The Guardian view on the case against Glenn Greenwald: an outrage in Brazil and beyond | Editorial | Opinion

The campaign in Brazil against the investigative journalist Glenn Greenwald could hardly look more personal. The country’s far-right president, Jair Bolsonaro, suggested last year that the American “may do jail time”, and has used homophobic slurs against him. Mr Greenwald and his husband, the Brazilian congressman David Miranda, have faced not only lies and verbal attacks but death threats: “Neither my husband, nor I, nor our children, have left our house in the last year without armed security, armoured vehicles, teams of security,” he said this week.

Now Mr Greenwald, an outspoken critic of the president, has been charged with cybercrimes over the publication of leaked phone messages apparently showing collusion between prosecutors and Sérgio Moro, then a judge, but now justice minister. They fuelled concerns about the huge Car Wash anti-corruption investigation: while it uncovered shocking abuses, it also raised suspicions of political bias. Mr Moro oversaw the trial that led to the jailing of the popular former president Luiz Inácio Lula da Silva, whose conviction eased Mr Bolsonaro’s election.

The case against Mr Greenwald accuses him of “facilitating the commission of a crime”. The journalist says he was extremely careful not to take part in any crime, and neither federal police nor a supreme court justice found grounds to pursue him. Many are shocked by the prosecutor’s decision to charge Mr Greenwald nonetheless. But Mr Bolsonaro and his allies regularly demonstrate their contempt for institutions. What better way to spread the message that authorities can act with impunity, instilling fear – especially when the target is a high-profile US citizen?

Those voicing outrage include Edward Snowden and media freedom campaigners, but also those who have been at odds with Mr Greenwald in the past. Hearteningly, the conservative president of the lower house of congress in Brazil has denounced the decision and some supreme court judges have reportedly said they would reject the case. This is, of course, an attack on press freedom. But a free press is also a safeguard of Brazilian democracy itself. Mr Bolsonaro is not only racist, sexist and homophobic, but has defended dictatorship, praised the most notorious torturers of the military regime that ran Brazil from 1964 to 1985, and called for his political opponents to be shot.
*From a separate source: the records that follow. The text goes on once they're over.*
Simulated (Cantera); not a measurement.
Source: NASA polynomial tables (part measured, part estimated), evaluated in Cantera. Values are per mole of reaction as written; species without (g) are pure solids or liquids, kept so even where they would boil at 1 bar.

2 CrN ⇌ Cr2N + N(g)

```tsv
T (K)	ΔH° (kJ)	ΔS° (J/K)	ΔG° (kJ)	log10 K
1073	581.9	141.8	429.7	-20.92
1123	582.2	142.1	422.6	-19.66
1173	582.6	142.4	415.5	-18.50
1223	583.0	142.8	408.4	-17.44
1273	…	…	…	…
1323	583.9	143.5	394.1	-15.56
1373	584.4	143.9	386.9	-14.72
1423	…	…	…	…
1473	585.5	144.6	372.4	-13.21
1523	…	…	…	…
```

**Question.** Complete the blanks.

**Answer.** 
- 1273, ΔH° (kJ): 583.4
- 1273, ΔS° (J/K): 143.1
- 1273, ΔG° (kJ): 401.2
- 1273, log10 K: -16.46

Like other authoritarians he has been enabled by the US president; the men have expressed their mutual admiration. The Trump administration has attacked press freedom, not only through the president’s imprecations against “fake news” and inveighing against individual journalists, but also through the decision to prosecute Julian Assange on charges of publishing classified information through WikiLeaks: a clear assault on first-amendment rights. Populist rightwing authoritarians are thriving on their alliances. Defending Mr Greenwald is a matter of international, not just individual, importance.